Friday, April 28, 2006

 

Say Cheese!

For about two blocks between the White House just west of Ala-Too square in the center of Bishkek east down Prospect Chui to Tsum, from early in the morning until well after dark every day of the week, the north side of the street is littered with photo booths. These aren't the sort of photo booths you might find in a mall or movie theatre with a ratty curtain pulled shut on a teenaged couple canoodling before a mechanized camera. These photo booths are more like public art installations designed by a tourism ministry with a miniscule budget and a fabulous eye for camp.

The thing is though, these booths aren't just for tourists (you're just as likely to see a Kyrgyz family posing as you are tourists, which there aren't too many of in the first place) and they're definitely not governmentally controlled. The booths are run by men (they all seem to be run by men, unlike virtually every other sort of service industry in Bishkek excepting taxis--bazaars, kiosks, restaurants: all women), men with old cameras and an eye for kitsch that could rival John Waters. If only they knew what they were doing was kitschy. There's a certain sincerity to the collections of toy cars, stuffed animals, fake trees, mannequins dressed as Father New Year or a snow leopard, trellises rung with plastic ivy and garland and proclaiming in hand-painted Cyrillic letters "Bishkek 2006" or "Happy New Year" or "Happy Nooruz." There are a number of such set-ups visible in the background in some of the pictures from Nooruz and the winter holidays among our pictures on Flickr (here and here, for instance).

E and I have long wanted a photo booth picture, but have been holding out either for something truly wonderful or for the right mood to strike. On Tuesday we found both. We were walking west on Chui heading from the direction of Tsum back toward the square. We had just come back up from the underground bazaar at the Chui/Moscovskaya intersection and were about halfway to the next corner when I tapped Erin on the shoulder and pointed off to our right.

"That," I said. "We need to do that."

Erin turned her head and gasped. Then, when her faculties were back up to full capacity, she nodded. We moved over to the guy lounging under the umbrella attached to his little stand and asked him how much. The picture ran twenty-five som, which is about sixty cents American, give or take.
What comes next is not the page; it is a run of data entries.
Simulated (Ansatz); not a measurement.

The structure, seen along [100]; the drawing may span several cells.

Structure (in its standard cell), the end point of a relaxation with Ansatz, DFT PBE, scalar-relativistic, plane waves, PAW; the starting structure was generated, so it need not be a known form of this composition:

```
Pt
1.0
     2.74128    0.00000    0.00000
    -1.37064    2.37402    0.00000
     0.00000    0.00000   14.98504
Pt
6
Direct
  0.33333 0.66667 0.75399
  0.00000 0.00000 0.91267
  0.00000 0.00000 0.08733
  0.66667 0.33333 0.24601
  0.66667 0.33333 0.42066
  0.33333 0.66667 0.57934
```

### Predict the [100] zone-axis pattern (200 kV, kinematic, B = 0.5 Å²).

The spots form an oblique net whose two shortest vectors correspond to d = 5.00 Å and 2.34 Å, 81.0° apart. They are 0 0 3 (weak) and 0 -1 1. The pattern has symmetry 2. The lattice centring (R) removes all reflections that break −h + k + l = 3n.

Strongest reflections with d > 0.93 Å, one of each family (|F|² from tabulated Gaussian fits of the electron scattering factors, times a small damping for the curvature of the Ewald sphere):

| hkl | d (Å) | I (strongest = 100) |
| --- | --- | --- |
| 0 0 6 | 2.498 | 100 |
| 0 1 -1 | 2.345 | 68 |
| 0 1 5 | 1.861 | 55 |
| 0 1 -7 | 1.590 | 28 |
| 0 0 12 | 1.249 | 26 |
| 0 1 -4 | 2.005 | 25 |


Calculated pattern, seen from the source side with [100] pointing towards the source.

Erin nodded and said, "Okay, excellent. We want that." She raised her arm and pointed to the plastic patio furniture sitting in the sun twenty feet away, two chairs flanking a table topped with a tower of plastic flowers and fronted with a couple of seemingly Bedazzled hearts. All of this sat in front of a sign that stood maybe six feet tall bookended by two braying horses, their front hooves at either side of a circular emblem reading "Bishkek 2006" in Russian above a picture of a mountain range, rays of sun, and, due to some brilliant stroke of Dadaist inspiration on the part of its creator, a smiling pink cartoon puppy. Because nothing says Bishkek like a smiling pink cartoon puppy.

"There?" the man asked.

"Most definitely," we replied.

Posin' in the streets
You'll have to excuse the quality of the photo: as our resources are a bit slim here, rather than scan the photo I simply took a picture of it. Glare and a bit of fuzziness ensued. My apologies.